Protecting Land, Protecting People

BulkanFrom Guyana to Vancouver, Janette Bulkan has built a career on protecting indigenous land rights and access to resources.

Her involvement with social issues in forestry began after she noticed more and more chainsaws in indigenous communities in her homeland of Guyana. The men from these communities were getting into logging.

According to Bulkan, the assumption was that any illegal logging in the country was the work of small-scale, local forestry operations. But after visiting forest sites and documenting practices around the country, she saw that it was the large-scale operations that were not adhering to guidelines and policies.

“Many of these operations were owned by transnational corporations which held, or illegally rented, logging concessions,” she says.

A new UBC faculty member, Bulkan investigated the slippages between national policies, and government and private sector practices, in forestry in Guyana for her PhD research, which began in 2003 at Yale University. She also worked with indigenous groups to document how these large companies were violating well-established forestry guidelines, land claims and human rights.

They took their concerns to the international banks supporting one of the transnational loggers. As a result, one bank reduced its investments in the sector, and the government imposed penalties on illegal operations.

“Now illegal logging is almost always talked about in the context of what happens on large-scale forestry operations.”

For Bulkan, this was an example of how business contracts may put the security of indigenous people at risk, despite the safeguards put in place to protect these communities.

“They have been living on that land for thousands of years. If their rights to that land are at risk, they are at risk,” she says. “Some of the world’s most biodiverse areas are home to local, indigenous people. So working with indigenous peoples to safeguard their rights brings global as well as local benefits.”

Bulkan is teaching indigenous forestry and community forestry in the Department of Forest Resources Management. She sees many similarities between the obstacles faced by indigenous groups from her home country and those faced by Canada’s First Nations. More than 75 per cent of Guyana is covered in forests. Like Canada, Guyana’s economy is strongly tied to natural resource extraction. There is also a growing interest to use the forests for purposes other than logging, such as selling carbon credits. In both countries, issues around indigenous land rights and land ownership continue to persist.

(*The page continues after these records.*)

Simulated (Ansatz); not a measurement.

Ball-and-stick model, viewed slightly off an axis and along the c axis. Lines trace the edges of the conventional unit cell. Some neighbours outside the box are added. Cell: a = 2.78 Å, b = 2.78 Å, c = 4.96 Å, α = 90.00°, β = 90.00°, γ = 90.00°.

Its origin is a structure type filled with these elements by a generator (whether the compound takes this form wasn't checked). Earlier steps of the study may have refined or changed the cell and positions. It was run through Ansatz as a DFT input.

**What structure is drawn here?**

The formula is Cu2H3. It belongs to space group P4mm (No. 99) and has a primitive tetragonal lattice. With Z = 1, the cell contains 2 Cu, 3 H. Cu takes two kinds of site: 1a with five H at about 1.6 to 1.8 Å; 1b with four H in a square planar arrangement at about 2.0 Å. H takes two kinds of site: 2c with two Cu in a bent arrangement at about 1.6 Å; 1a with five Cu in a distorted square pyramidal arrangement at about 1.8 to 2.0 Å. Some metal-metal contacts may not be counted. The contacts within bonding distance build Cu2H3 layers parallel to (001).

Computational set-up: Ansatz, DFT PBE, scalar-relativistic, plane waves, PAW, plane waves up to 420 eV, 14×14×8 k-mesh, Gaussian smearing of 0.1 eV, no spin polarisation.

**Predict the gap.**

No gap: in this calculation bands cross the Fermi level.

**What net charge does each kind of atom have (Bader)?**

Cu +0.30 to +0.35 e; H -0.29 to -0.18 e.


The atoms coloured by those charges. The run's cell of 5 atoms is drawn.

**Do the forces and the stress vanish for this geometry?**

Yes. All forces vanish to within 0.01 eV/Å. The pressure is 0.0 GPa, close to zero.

Bulkan has been involved in the Forest Carbon Partnership Facility in Suriname, which is coordinated by the World Bank, and other aspects of forest carbon management under what is known as the REDD+ approach (Reducing Emissions from Deforestation and forest Degradation).

As one of her next projects, she plans to connect indigenous groups in B.C. and Guyana that may benefit from payments in exchange for protection of one or some of a basket of forest-based environmental services such as sequestered forest carbon, globally important habitat or biodiversity, and supplies of clean water. She wants to help them demonstrate their legal rights to these resources and to use those rights to provide small but reliable incomes from environmental services so they can develop long-term strategies to support their growing populations.